Cabinet reshuffle: Who are Kier Starmer’s picks for the UK’s green economy?

Starmer chose his Cabinet this afternoon (5 July) after announcing his general election success in the small hours. Labour won by a landslide, with more than 400 seats, as the Tories lost more than 240.

The new Labour Government is expected to set more ambitious targets to scale renewable energy, boost energy efficiency and grow priority green manufacturing sectors like hydrogen. It will also enhance corporate climate transition plan requirements and continue the delivery of the 25-Year Environment Plan.

Starmer last reshuffled his Shadow Cabinet in September 2023, in preparation for the general election. As such, there are few surprises in his post-election picks for senior Ministers with touch-points to the UK’s green economy.

Here, edie provides a handy ‘who’s who’ of Labour Secretaries of State for readers.

Rachel Reeves – Chancellor

As expected, Reeves is the UK’s first female Chancellor. She has described her appointment as “the honour of my life”.

Reeves is best known in the green economy for making, then retracting, a commitment to unlock £28bn of investment each year. The commitment was watered down earlier this year with Reeves placing the blame at the Tories. Labour is now targeting £7.3bn for priority green manufacturing sectors, plus three times more private investment in these industries, as part of a forthcoming industrial strategy.

Reeves has served in the Labour Shadow Cabinet since October 2010 and held multiple roles on Select Committees relating to business, trade, innovation and skills.

Reeves will be flanked by Darren Jones as Chief Secretary to the Treasury. Jones spearheaded the BEIS Select Committee until it was disbanded after Rishi Sunak created DESNZ.

Ed Miliband – Secretary of State for Energy Security and Net-Zero

Miliband is the Labour Party’s most experienced MP when it comes to senior climate roles. He was Secretary of State at the Department for Energy and Climate Change from 2008 to 2010, when he stepped up as Labour Party Leader.

After losing the Party leadership in 2015, he held Shadow Secretary positions at BEIS and then DESNZ. In total, he’s served as a Secretary in a sustainability-related role for six years.

Miliband has been a regular feature at UN climate COPs and other regional and international sustainability events.

Leading DESNZ, he now has the challenging task of setting up a publicly owned renewable investment entity, Great British Energy, and charting a path to a decarbonised electricity system by 2030. He will also play a key role in delivering the Party’s commitments on phasing out North Sea oil and gas licencing, improving energy efficiency and mainstreaming electric heating.

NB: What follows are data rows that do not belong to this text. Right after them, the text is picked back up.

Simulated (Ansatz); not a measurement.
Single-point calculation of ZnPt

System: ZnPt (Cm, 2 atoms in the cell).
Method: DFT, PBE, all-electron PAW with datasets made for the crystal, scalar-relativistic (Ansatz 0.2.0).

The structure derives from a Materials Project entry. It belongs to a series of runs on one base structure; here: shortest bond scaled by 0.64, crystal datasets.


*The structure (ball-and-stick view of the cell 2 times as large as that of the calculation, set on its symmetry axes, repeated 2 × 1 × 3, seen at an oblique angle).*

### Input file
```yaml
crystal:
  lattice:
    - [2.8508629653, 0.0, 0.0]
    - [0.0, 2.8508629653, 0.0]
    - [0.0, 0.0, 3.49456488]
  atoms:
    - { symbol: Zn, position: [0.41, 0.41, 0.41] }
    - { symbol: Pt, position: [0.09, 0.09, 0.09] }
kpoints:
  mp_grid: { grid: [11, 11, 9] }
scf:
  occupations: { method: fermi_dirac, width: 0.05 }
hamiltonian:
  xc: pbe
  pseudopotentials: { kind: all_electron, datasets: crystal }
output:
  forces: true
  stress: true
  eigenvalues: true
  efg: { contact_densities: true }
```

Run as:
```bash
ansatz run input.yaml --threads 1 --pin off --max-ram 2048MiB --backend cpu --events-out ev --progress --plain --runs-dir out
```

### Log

Steve Reed – Secretary of State for the Environment, Food and Rural Affairs

Croydon North MP Steve Reed was handed the Defra brief in the Shadow Cabinet last September, following experience in equivalent roles relating to justice, communities and local government. Reed succeeded Jim McMahon, who stepped down citing ill health.

Defra has a sizeable in-tray of policy carried over from the last Government. The department will need to produce a Land-Use Strategy, identifying how the UK could balance increasing demands for housing, nature restoration, energy production and infrastructure.

It will also be tasked with operationalizing the National Food Strategy, rolling out new post-Brexit farmer payment schemes and implementing the long-delayed Resources and Waste Strategy.

Labour has notably pledged to create three new National Parks and a series of ‘National River Walks’.

Peter Kyle – Secretary of State for Science, Innovation and Technology

Hove and Portslade MP Peter Kyle was given the Science, Innovation and Technology brief within the Shadow Cabinet last September.

An MP since 2015, he sat on Select Committees relating to business, trade, innovation and skills until 2021.

Labour has promised to host fewer fiscal events and set out decade-long investment plans for bodies such as Innovate UK to provide more certainty to investors in fast-growing clean technologies.

Louise Haigh – Secretary of State for Transport

MP for Sheffield Heeley since 2015, Haigh has held the Shadow Transport Secretary post since late 2021.

She will now play a key role in activating Labour’s commitments to reinstate the 2030 ban on new petrol and diesel car and van sales; reform and electrify the rail network and encourage walking and cycling.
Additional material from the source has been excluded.